Tuesday, August 14, 2007

Japan Q2 2007 GDP Slowdown and Recovery

From the FT today:


Slowdown fails to dent Japanese recovery

By Michiyo Nakamoto in Tokyo

Published: August 13 2007 18:48 | Last updated: August 13 2007 18:48

The Japanese economy grew at a slower pace than expected in the second quarter, but the underlying picture of a recovering economy remains intact, economists said on Monday.

Real gross domestic product rose by only 0.1 per cent in March to June compared with the preceding three months as weak exports and a fall in housing and public investment took their toll on the broad economic figures.

Thanks to firm consumption and corporate investment, however, the economy did not stagnate. “The data suggest that the economy is growing at a decent pace,” Hiroshi Shiraishi, economist at Lehman Brothers in Tokyo, noted.
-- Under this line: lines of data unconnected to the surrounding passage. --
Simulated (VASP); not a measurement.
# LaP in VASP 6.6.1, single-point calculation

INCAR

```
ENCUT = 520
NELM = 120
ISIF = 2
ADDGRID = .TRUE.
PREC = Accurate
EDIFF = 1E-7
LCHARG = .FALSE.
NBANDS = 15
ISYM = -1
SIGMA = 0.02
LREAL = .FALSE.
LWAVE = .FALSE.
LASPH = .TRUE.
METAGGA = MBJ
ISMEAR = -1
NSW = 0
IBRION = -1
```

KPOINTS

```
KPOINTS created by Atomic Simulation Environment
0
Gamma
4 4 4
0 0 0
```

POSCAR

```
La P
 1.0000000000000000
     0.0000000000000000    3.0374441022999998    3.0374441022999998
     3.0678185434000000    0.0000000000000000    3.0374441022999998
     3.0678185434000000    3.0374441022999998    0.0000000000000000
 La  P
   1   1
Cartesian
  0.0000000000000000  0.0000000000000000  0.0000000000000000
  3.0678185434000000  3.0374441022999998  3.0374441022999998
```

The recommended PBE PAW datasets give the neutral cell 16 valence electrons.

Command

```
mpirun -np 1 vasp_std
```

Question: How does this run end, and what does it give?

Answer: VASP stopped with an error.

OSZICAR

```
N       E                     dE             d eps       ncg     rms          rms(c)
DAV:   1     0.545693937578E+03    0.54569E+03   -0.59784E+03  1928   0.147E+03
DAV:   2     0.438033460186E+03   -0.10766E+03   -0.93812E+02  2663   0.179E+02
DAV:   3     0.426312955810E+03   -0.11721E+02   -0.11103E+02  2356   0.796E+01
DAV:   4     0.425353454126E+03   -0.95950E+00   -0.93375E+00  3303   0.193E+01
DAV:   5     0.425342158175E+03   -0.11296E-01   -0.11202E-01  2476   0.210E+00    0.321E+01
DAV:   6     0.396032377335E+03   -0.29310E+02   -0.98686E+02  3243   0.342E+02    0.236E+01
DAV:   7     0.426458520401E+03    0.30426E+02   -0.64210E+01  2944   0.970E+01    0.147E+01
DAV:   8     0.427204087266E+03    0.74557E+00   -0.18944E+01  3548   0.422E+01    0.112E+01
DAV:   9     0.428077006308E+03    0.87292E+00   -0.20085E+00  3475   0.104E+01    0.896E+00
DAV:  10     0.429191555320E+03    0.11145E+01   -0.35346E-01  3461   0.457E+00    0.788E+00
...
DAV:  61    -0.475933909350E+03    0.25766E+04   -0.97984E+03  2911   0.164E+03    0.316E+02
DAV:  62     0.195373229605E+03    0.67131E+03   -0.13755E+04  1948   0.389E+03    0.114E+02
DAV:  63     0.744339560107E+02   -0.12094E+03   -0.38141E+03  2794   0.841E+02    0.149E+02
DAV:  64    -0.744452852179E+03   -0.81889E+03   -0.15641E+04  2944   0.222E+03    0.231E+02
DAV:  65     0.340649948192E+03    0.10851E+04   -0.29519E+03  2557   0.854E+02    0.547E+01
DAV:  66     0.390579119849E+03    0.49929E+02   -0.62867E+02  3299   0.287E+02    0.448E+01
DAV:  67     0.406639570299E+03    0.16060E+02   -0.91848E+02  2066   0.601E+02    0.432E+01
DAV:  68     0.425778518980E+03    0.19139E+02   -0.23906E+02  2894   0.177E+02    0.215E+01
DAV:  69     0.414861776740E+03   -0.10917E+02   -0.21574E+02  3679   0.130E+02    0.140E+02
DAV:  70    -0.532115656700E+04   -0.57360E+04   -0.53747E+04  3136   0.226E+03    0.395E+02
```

Although the growth rate has dropped from 0.8 per cent in the January-March quarter and 1.3 per cent in last year’s final quarter, the dramatic decline in the headline figures was caused by a drop in quarterly export growth from 3.4 to 0.9 per cent and sharp falls of 2.1 per cent in public investment and 3.5 per cent in residential investment.

This masked a much less serious slowdown in Japan’s private sector economy. Household consumption growth slowed from 0.8 per cent in the first quarter to 0.4 per cent. Private sector investment grew by 1.2 per cent, up from the 0.3 per cent growth in the first quarter, something Richard Jerram, economist at Macquarie Securities, said was encouraging.

Analysts said the weaker figures should not affect the Bank of Japan’s decision whether or not to raise rates next week, although a rise would be unlikely following global market jitters related to the US subprime mortgage market.

The BoJ on Monday injected a further Y600bn ($5bn, €3.7bn, £2.5bn) into the money market, following its Y1,000bn emergency fund injection on Friday, in a move aimed at easing pressure on the overnight money market interest rates, which edged up higher than the bank’s target of 0.5 per cent. But these operations have been small compared with those in the eurozone and the US as Japanese banks have not found it nearly as difficult as European banks to borrow from each other on a short-term basis.

“The impact is limited. There is no panic widening of spreads in Japan,” says Takahiro Tazaki, director of structured credit and securitisation research at Barclays Capital in Tokyo.

And on Monday the Tokyo Stock Exchange regained its composure, with the benchmark Nikkei 225 closing up 35 points at 16,800.05. The broader Topix index, however, fell to 1,632.64, its lowest close since December last year.

Some analysts believe the BoJ could still raise rates this month, although that possibility has receded amid global market turmoil. “We still think there is a 50 per cent chance the BoJ will raise rates,” said Mr Shiraishi.

However, “it will be difficult to raise rates”, unless global markets stabilise fairly early on this week, he added.

The importance of exports to Japanese growth rates shows the economy to remain vulnerable if the US and European economies slow down as a result of the crunch in the credit markets.